The Circle

Posted on 07. Dec, 2009 by in Uncategorized

“I am very sensitive to the fact that my New York is only one New York, and that a successful paper should reflect all the cities out there.” – Wendell Jamieson

I write to praise newspapers, not to bury them.

Richard Perez-Pena is already on the Death and Burial of News Organizations Great and Small beat for The New York Times, and his sources are far better than any I can muster.

While my experience, like most, began with the physical newspaper with which most are familiar, it has grown to include the homepages of various papers beamed to my laptop. While the word ‘newspaper’ obviously means ‘tree pulp on which true information has been printed,’ I prefer a more existential definition.

-Warning! Math metaphor alert! –

A circle is nothing more than a line turned back on itself, without beginning or end. A line is nothing more than a collection of individual points laid along the same path that have the illusion of continuity. So a circle is not really a thing in and of itself, but a portrait of a series of points surrounding a central radius.

A newspaper is no different. Whether it arrives as a sheaf of dead trees on your doorstep or as a flash of hypertext in your web browser, a newspaper is an enormous group portrait of individuals whose lives play out around a defined center. That center can be small as a neighborhood or expand to the world entire, but no matter what, newspaper readers get an accurate impression of the circle through portraits of the points.

If the world is a circle, then newspapers show us both the big picture and the small, often simultaneously. This ability to show many perspectives while still presenting a single coherent picture made Picasso immortal; we take it for granted in newspapers.

Wendell Jamieson edits the City Room blog at The Times. His quote above perfectly expresses my sentiments about the value and necessity of newspapers. All the people of New York have their New York, all the reporters covering New York have their New York, all the editors reading the reporters’ copy have their New York, and together they form a daily reflection of the city, of the city’s place in the state, of the state’s place in the nation, of the nation’s place in the world.

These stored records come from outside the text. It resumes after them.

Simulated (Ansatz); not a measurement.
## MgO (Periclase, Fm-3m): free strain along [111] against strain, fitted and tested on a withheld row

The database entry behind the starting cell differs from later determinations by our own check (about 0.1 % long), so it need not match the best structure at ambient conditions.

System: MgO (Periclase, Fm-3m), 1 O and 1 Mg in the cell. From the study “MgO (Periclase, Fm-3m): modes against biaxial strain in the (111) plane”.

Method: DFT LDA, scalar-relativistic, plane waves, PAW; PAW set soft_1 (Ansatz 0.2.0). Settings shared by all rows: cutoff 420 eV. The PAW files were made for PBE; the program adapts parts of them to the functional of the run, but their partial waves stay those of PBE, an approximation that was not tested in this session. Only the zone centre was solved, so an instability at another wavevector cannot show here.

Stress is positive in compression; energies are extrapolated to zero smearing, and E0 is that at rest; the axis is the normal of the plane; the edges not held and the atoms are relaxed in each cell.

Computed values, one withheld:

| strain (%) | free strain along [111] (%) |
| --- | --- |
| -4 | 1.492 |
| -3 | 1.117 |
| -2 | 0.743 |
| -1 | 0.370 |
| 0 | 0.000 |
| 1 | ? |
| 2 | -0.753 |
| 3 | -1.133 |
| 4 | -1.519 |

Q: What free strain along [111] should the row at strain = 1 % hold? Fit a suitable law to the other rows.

When I click on the City Room blog, however, it’s free. Great for me. Unfortunately for the Sulzbergers and their employees, there are 15 stories posted on the blog, supported by three small advertisements. This is untenable, as the mounting pile of newspaper carcasses shows. I want to continue to be able to read both the master narrative of the world and the smaller stories of the people who compose it. I consider it as important to understanding as mathematics, as valuable as any painting.

Please make me pay for news. I’d much rather continue to read The New York Times than give its eulogy.